Once both of those issues were addressed, recognizing the linear algebra in the problem allowed both cleaner code, and also allowed julia to call into blas to do more efficient matrix multiplication. (900 μs). Here is the most updated code that is about a factor of 3 better than the equivalent numpy
using LinearAlgebra
function test(x0,dx,n)
Q = collect(-x0:dx:x0-dx)
A = complex.(exp.(-(Q.-transpose(Q)).^2))
B = exp.(-im.*transpose(1:n-1).*Q)
z = Matrix{ComplexF64}(undef, n-1, length(Q))

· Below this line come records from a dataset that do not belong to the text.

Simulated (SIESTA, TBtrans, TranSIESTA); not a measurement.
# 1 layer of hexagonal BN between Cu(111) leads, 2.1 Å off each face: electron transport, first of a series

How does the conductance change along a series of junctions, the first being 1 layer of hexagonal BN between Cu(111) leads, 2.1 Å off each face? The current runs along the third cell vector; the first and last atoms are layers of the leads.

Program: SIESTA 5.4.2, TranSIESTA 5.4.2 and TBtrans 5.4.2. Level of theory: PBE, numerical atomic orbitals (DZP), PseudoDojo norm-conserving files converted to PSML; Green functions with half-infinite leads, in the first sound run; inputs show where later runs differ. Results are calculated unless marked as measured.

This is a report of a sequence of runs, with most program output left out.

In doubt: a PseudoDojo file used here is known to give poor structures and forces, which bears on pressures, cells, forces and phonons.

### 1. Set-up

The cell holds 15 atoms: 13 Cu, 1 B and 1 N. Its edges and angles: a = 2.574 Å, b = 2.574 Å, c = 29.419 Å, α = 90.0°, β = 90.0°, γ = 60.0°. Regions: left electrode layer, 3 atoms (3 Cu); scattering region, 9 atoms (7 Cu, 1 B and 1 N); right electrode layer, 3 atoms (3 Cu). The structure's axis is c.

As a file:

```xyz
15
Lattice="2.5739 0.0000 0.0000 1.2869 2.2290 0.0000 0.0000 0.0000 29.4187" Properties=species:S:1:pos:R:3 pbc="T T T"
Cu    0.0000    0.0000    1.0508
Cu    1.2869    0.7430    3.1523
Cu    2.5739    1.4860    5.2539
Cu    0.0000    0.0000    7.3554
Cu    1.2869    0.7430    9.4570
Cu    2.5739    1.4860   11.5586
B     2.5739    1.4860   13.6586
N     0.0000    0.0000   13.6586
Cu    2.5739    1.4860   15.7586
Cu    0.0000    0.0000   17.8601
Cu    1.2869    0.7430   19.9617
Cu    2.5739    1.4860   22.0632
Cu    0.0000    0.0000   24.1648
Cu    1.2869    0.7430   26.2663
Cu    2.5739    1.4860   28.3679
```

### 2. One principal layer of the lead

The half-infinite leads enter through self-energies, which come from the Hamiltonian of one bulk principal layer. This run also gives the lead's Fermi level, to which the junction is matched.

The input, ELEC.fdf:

for (i, q) in enumerate(Q)
total = transpose(@view A[:, i]) * B
z[:, i] = dx*exp(-q*im) .* total
end
z
end
In response to the numba attempt, here is one more attempt that gets down to 725μs by working around a bug where multiplying real and complex arrays would convert the real to a complex. Manually coding the multiplication yields this.
function test(x0,dx,n)
Q = collect(-x0:dx:x0-dx)
A = exp.(-(Q.-transpose(Q)).^2)
B = exp.(-im.*transpose(1:n-1).*Q)
rB = real.(B)
iB = imag.(B)
z = Matrix{ComplexF64}(undef, n-1, length(Q))
for (i, q) in enumerate(Q)
At = transpose(@view A[:, i])
total = (At * rB) .+ (At * iB).*im
z[:, i] = dx*exp(-q*im) .* total
end
z
end
Upvotes: 8